For Barman, nature, both its vagaries and its abundance, were an integral part of her world. Her father served in the army, so Barman was sent to live with her grandmother in Pub Mazirgaon, a village on the banks of the Brahmaputra. Young Barman was inconsolable at being separated from her parents, so, to keep her occupied, her grandmother would take her to their paddy fields and tell her stories about birds and animals. The love for the natural world she developed in those years left a lasting imprint, one that led Barman to devote her life to wildlife conservation—specifically saving the endangered greater adjutant stork.
Known as the Hargila (meaning bone-swallower) in Assam, the greater adjutant stork is the second-rarest stork in the world. At fewer than 1,200 individuals, this species currently stands at less than one per cent of their numbers a century ago. Their dwindling population is largely driven by global warming and human activity that has destroyed the wetlands where they forage. Rapid urbanization has also led to loss of nesting trees. Unlike charismatic megafauna, such as the giant panda or lions, whose attractive appearances help garner widespread support for their protection, these tall, bald, ungainly birds with their spindly legs that move in a stiff, military gait (hence, the prefix ‘adjutant’) and elongated yellow-orange neck with an inflatable throat pouch suffer from a bias in conservation campaigns. “Hargilas also bear a reputation of being ill-omens. Their dietary preference for carrion and their foul-smelling droppings add to the local population’s distaste,” says Barman. It was her first-hand experience of the repugnance with which the species is treated that sparked her pivot to working on championing the Hargila.
In 2007, Barman, who was then working on her PhD about these birds from Gauhati University, received a call from a contact: A villager was felling a stork nesting tree on his premises in Dadara. She rushed to the site, where the sight of nine broken nests and the dead and injured chicks broke her heart, “My twin daughters had just turned two and I think my maternal instinct kicked in. I wanted to do some-thing to protect these babies.”
An emotional Barman engaged with those who had gathered to talk about the importance of the storks and their nesting trees: As natural scavengers, they clean their environment and maintain ecological balance. But who was she to tell them what to do with these ill omens? the locals countered. Would she turn up to clean up the mess these pests created? This harrowing exchange led to an inner shift. “What was the point of writing my thesis on them, if there was no way of actually saving these birds? I had to start with changing the perception that the birds were bringers of pestilence, and bad omens.” Not one to shy away from a challenge, Barman put her PhD on hold and set to work. Her experience of volunteering with Aaranyak, a Guwahati-based wildlife NGO, where she is now a senior project manager, had taught her the value of community participation.
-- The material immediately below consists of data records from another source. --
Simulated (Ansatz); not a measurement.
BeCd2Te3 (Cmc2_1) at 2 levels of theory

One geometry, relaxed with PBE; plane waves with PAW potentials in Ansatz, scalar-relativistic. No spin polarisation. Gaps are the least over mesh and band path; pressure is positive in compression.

The support of local women, says Barman (seen here in blue) is the key “to build anything sustainable,” and critical to the success of her campaign to save the greater adjutant stork
“I started engaging with the women in the village—the men tended to react with derision or dismissal. In our experience, educating and securing the participation of women ensures that the learnings pass on to the next generation. That’s the way to build anything sustainable,” Burman says. This led to the creation of the, now 10,000-strong,all-women Hargila volunteer army to help save this vulnerable species.
Through programmes celebrating landowners who allowed nesting trees to continue growing on their property, cooking competitions in backyards, and several other such events, Barman began to spread the word and draw community support. “I finally broke ground at a baby shower I organized for the Hargila mother where woman attendees no longer looked at me with awkward, uneasy glances. Their smiles had turned warm, even empathetic,” she recalls. She started visiting naamghars (prayer houses), wherewomen would make offerings for their child’s success and well-being. “I started the same for the Hargila during its breeding season,” says Barman.
A decade of community mobilization, pledge programmes and public meetings later, slowly yet surely, Barman’s army grew. Today, around 400 women have been trained to actively campaign and work on conserving this rare bird. The group’s activities include awareness-building in schools and plantation drives in which 45,000 saplings were sown near nesting trees to support the stork’s future populations. In 2017, they started an assisted breeding program, building tall bam-boo platforms where the birds could nest and hatch their eggs.
The Greater Adjutant Stork
A key component that allowed Barman to successfully integrate conservation efforts into the village cultural life was her idea of building related livelihoods. Weaving is a long-standing craft in Assam, so Barman secured a government donation to procure 30 high-tech looms and good quality yarn and created a self-help group that employed women to weave stork motifs on textiles. Eighty women were also given sewing machines to make bags, cushion covers and other items from the handwoven fabrics. This “entrepreneurial vision” in marrying conservation efforts with an economic incentive was highlighted at the UN Champion of the Earth Awards, which she won in 2022. She also received the the Whitley award and the 2017 Nari Shakti Puraskar, the highest civilian award for women in India.
Currently, the number of greater adjutant nests in Dadara, Pacharia and Singimari villages in Assam’s Kamrup district has grown from 28 in 2010 to more than 250, making it the largest breeding colony of greater adjutant storks in the world. The once reviled stork is now a symbol of community pride, its likeness appearing on henna motifs, celebration decor and even in devotional songs.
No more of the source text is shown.